Changing the environment of Mississippi public schools could change the trajectory of our brain drain because more people would have better chances of attending good colleges with more scholarship opportunities, and more people would choose to move back to Mississippi so their children would have good school systems.
“We’ve had the worst brain drain in any point that I can remember in my history,” said Attorney General Hood.
The increase in cost for attending four-year colleges has also increased and could be another reason students are being forced to leave the state to find jobs.
“For the first time in our history, I’ve seen where we’re at the point where we’re not trying to encourage our kids to get a four-year education because they are going to take on all of this debt,” said Attorney General Jim Hood.

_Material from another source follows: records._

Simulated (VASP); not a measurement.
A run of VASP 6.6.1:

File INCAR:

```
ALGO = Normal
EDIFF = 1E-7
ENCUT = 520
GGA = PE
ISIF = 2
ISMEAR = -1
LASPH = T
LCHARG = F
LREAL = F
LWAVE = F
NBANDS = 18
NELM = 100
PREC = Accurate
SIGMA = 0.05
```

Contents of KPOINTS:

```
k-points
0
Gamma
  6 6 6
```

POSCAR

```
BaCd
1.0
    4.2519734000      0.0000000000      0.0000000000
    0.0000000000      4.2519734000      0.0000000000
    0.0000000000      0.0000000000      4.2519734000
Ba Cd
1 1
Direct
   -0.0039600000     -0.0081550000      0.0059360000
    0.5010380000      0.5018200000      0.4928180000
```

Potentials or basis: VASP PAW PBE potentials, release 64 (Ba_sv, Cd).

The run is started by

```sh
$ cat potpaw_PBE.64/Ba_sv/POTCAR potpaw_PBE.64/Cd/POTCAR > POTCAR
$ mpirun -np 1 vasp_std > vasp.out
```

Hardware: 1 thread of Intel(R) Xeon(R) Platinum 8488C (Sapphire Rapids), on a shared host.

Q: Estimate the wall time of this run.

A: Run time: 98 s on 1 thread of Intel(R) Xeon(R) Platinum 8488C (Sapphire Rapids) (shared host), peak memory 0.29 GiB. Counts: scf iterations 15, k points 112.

“So, if they’ve got $70,000 of debt for an undergraduate education, they’ve got to move out of state, because you can’t get a job [in Mississippi] that [allows you to] pay that, have a house, buy a car, and have a family,” said Hood. “So, if you’ve got that kind of debt, what we’ve got to do is try to reduce it.”
“If we can reduce the cost [of going to college] and keep those kids here, that’s the biggest investment we can make other than pre-K education,” said Hood.
Conversation continues at the Capitol about how to solve this problem of keeping educated young people in the state of Mississippi, and Rep. Anderson said he hopes new legislation surrounding this issue will appear before the end of this session.